Exercise: Let $\mu$ be a Lebesgue-Stieltjes measure on $\mathscr{B}_{\mathbb{R}}$ invariant for the class of right half-closed intervals of $\mathbb{R}$, so that, $\mu(a+I)=\mu(I)$, for all $a\in\mathbb{R}$ and $I=(x,y]$. Show that, in $\mathscr{B}_\mathbb{R}$, $\mu=c.Leb$ where c\in$\mathbb{R}$ and Leb denotes the Lebesgue measure.
I posted this question on another thread and this answer from another thread was suggested. Due to the fact it is an old post I did not expect the author to answer me:
The answer was:
"Here is a way to argue out. I will let you fill in the details.
- If we let $\mu([0,1))=C$, then $\mu([0,1/n)) = C/n$, where $n \in \mathbb{Z}^+$. This follows from additivity and translation invariance.
- Now prove that if $(b-a) \in \mathbb{Q}^+$, then $\mu([a,b)) = C(b-a)$ using translation invariance and what you obtained from the previous result.
- Now use the monotonicity of the measure to get lower continuity of the measure for all intervals $[a,b)$.
Hence, $\mu([a,b)) = \mu([0,1]) \times(b-a)$." by user17762
Attempted proof: 1) It is true the $[0,1]=\bigcup_{i=0}^{n}(\frac{i}{n},\frac{i+1}{n}]$
Since the measure $\mu$ is invariant then $\mu((\frac{i}{n},\frac{i+1}{n}])=\mu((\frac{i}{n}-\frac{1}{n},\frac{i+1}{n}-\frac{1}{n}])=\mu((\frac{i-1}{n},\frac{i}{n}])$, which proves every individual set of the covering has the same measure then by addititvity $\mu((0,1])=\mu(\bigcup_\limits{i=0}^{n}(\frac{i}{n},\frac{i+1}{n}])=\sum_\limits{i=0}^{n}\mu((\frac{i}{n},\frac{i+1}{n}])=\mu((0,1])$
This implies $\mu((0,\frac{1}{n}])=\frac{C}{n}$.

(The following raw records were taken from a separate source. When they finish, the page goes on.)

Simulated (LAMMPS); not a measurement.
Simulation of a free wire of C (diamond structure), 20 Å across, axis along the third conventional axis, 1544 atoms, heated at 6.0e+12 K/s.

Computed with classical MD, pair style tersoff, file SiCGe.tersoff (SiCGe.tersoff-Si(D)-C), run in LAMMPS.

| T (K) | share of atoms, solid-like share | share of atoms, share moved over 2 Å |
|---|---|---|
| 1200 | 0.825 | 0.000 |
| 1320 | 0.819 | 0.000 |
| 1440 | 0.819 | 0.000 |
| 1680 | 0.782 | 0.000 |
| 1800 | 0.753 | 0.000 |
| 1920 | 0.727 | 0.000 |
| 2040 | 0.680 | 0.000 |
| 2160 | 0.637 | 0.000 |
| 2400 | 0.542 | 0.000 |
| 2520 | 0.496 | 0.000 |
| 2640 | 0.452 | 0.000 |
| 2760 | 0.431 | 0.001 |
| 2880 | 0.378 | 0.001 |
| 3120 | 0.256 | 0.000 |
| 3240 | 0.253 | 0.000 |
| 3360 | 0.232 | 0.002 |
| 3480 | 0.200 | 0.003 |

However I am having trouble on proving 2) once I cannot relate the interval (a,b] and its respective length to the previous definition as the author intended.
Question:
Can someone help me prove point 2) and explain point 3)?
Thanks in advance!
Best Answer
Although you have another kind of intervals in your main question, you can easily "reverse" your proof to get $\mu((0,1/n])=C/n$ with $C=\mu((0,1])$. You are almost there, let me help you with part 2 first. For the measure of $(a, b] $ with $a, b\in\mathbb Q$ it is enough to consider the case with nonnegative rationals. Indeed we can always consider $(a, b] - a$ otherwise. One has by the exclusion property of the measure \begin{align}\tag{$*$}\mu((a,b])=\mu((0,b]\setminus(0,a])=\mu((0,b])-\mu((0,a])\end{align} So it is enough to show that for $a=p/q$ with $p,q$ nonnegative integers \begin{align} \mu((0,a])=Cp/q \end{align} We write \begin{align} \mu((0,a])=\mu\left(\bigcup_{k=1}^p \left(\frac{k-1}{q},\frac{k}{q}\right] \right) = \sum_{k=1}^p \mu\left(\left(\frac{k-1}{q},\frac{k}{q}\right] \right) = \sum_{k=1}^p \mu\left(\left(0,\frac{1}{q}\right] \right)=Cp/q=Ca \end{align} Since $a$ was arbitrary choice the same holds for $b\in\mathbb Q$ implying that equation $(*)$ can be written as \begin{align} \mu((a,b])=\mu((0,b])-\mu((0,a])=Cb-Ca=C(b-a) \end{align} I finish the proof in a (slightly) different way. Notice that \begin{align} \mathcal C:=\{(a,b]\ :\ a,b\in \mathbb Q\} \end{align} is a $\pi$-system that generates the Borel $\sigma$-algebra. We have just showed that \begin{align} C\operatorname{Leb}(A)=\mu(A) \end{align} for all $A\in\mathcal C$. By the uniqueness of measure, we conclude that \begin{align} C\operatorname{Leb}(A)=\mu(A) \end{align} for all $A\in\mathcal B$.